Obama makes progress on promises

Obama makes progress on promises

By Brittany Nielsen & Savannah McDade Posted March 3, 2010

Americans are accustomed to politicians making promises, but in the 2008 presidential campaign, Barack Obama made over 500 of them. Since the average person doesn’t have the time to keep track of such pledges, PolitiFact has kept track of, and followed the numerous promises. Listed below are just a few of the many promises as well as the status of each promise.

Promise: Urge states to treat same-sex couples with full equality in their family and adoption laws.

As a presidential candidate, Obama had said he “will use the bully pulpit to urge states to treat same-sex couples with full equality in their family and adoption laws.” So far he has not done that. During the months of April to December, Vermont, Iowa, Maine, New Hampshire and Washington, D.C., legalized same-sex marriage; Colorado, Washington, Nevada and Wisconsin legalized domestic partnerships. California, New York, and Maine’s voters or courts rejected same-sex marriage.

Promise: Close the Guantanamo Bay Detention Center.

On the campaign trail, he promised that he would close Guantanamo Bay in his first year. Guantanamo Bay is a detention center that holds terrorists that have been apprehended by the military. In May of 2005 and according to pbs.org there were 300 pages of declassified FBI reports that came to the public’s attention regarding the torture occurring in Guantanamo Bay. President Obama signed an executive order on January 22, 2009, to close Guantanamo Bay. However, Congress needs to decide what to do with the detainees and fund any new facility.

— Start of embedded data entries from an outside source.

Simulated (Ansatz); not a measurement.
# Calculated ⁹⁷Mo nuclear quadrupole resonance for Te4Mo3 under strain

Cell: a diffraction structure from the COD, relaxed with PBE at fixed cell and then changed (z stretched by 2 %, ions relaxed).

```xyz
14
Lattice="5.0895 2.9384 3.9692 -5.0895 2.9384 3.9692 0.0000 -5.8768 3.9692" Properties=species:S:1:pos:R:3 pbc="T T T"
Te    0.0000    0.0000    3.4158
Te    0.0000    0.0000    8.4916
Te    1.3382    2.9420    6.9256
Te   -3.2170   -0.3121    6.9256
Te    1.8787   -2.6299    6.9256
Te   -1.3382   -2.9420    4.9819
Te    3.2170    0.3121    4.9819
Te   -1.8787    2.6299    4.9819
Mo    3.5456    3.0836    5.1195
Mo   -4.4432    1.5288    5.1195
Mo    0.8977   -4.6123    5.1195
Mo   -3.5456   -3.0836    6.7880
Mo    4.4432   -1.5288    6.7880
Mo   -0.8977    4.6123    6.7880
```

“I think it has been long enough that we need to do something rather than storing them in some base in the Caribbean,” said Mr. Doc Welter when asked his opinion on Guantanamo Bay.

Promise: Repeal “Don’t Ask, Don’t Tell”

The “Don’t ask, Don’t tell” is a policy that has governed the service of gay and lesbians in the military since 1993. This policy prohibits gays and lesbians from openly serving in the military, it was proposed 17 years ago by former president, Bill Clinton. “I believe the Don’t Ask Don’t Tell policy was an easy way out for the Clinton administration that didn’t really want to tackle the issue head-on. It never solved anything,” said Mr. Jeff Setzer.

In his State of the Union speech on January 27, 2010, Obama said, “This year, I will work in Congress and our military to finally repeal the law that denies gay Americans the right to serve the country they love because of who they are.” According to politifact.com, this promise is in the works. Six days after his State of the Union speech, the top Pentagon officials gave some details to the Senate Armed Forces Committee on how Obama’s pledge will work.

Chairman of the Joint Chief of Staff, Mike Mullen, the nation’s top-ranked uniformed officer said, “It is my personal belief that allowing gays and lesbians to serve openly would be the right thing to do. No matter how I look at this issue, I cannot escape being troubled by the fact that we have in place a policy which forces young men and women to lie about who they are in order to defend their fellow citizens.”

Promise: Encourage water-conservation efforts in the West

In an effort to combat the issue of drought in the Western United States, Obama promised that he would “support federal policies to encourage voluntary water banks and other market-based conservation measures”. To do this, $175 million was included in the stimulus bill specifically for water conservation which includes water reclamation and grants to improve water efficiency and conservation. Water shortage is presently a major issue in Nevada; according to msnbc.msn.com, currently, a 10-year drought along the Colorado River may potentially affect roughly 30 million people because the Colorado River supplies much of Nevada, Arizona, and Southern California with drinking and irrigation water. A recent study found that there is a one-in-two chance that the water reservoirs of the Colorado River will dry up by 2050 if water management practices remain unchanged. However, Obama did invest in water conservation through the stimulus bill, so this promise is considered kept.